Actually I did look up briefly, I remember.
But as the hour went on I just sat and concentrated on my quilt project. I had made an interesting block and wanted to get up and show my mom, or tell her that I was really done quilting for the night now, and I looked up at her bedroom door and it was closed. I walked out into the living room and Andy Griffin was still playing on the TV and I turned it off and an eerie feeling came over me as silence enveloped the house (stupid word to use-enveloped/whatever I'll change it later)
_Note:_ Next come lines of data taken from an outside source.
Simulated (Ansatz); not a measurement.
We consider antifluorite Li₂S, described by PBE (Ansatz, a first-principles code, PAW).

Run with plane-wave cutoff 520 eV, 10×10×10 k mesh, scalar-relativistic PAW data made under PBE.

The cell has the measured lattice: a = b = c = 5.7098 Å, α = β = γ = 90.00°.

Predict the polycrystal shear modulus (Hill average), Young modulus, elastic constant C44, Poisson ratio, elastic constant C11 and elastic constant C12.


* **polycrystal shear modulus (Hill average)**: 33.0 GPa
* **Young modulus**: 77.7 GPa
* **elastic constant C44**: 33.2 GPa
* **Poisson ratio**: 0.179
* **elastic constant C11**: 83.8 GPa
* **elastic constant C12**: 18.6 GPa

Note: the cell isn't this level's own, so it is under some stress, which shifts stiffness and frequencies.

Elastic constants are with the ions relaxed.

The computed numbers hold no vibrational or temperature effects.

I turned around and looked at her door again, "Was she really in there?" "Had I said goodnight to her?" "Has she been here this whole time?" The whistle of the Andy Griffin show still playing in my head, I walked back into the sewing room and started to finish my block. I broke down and cried as it was eerily silent (another word I don't want to over use "eerily). I didn't think it proper to cry over a quilt, but I wiped the tears and sewed on. Then I decided to sort scrap material, dumping everything out onto the floor and halfway through realized it was too much, so I hurried along and went to change into my pajamas. Walking through the curtain in the hallway near the kitchen, feeling like I was walking by a ghost.
Knowing that one day I will break down and cry when she is gone, but for now, she is asleep and tomorrow we go to the fabric store.
This house will be too quiet. I will long for the sound of the ticking clock, the heater on the wall, and the old television shows that I've seen a thousand times.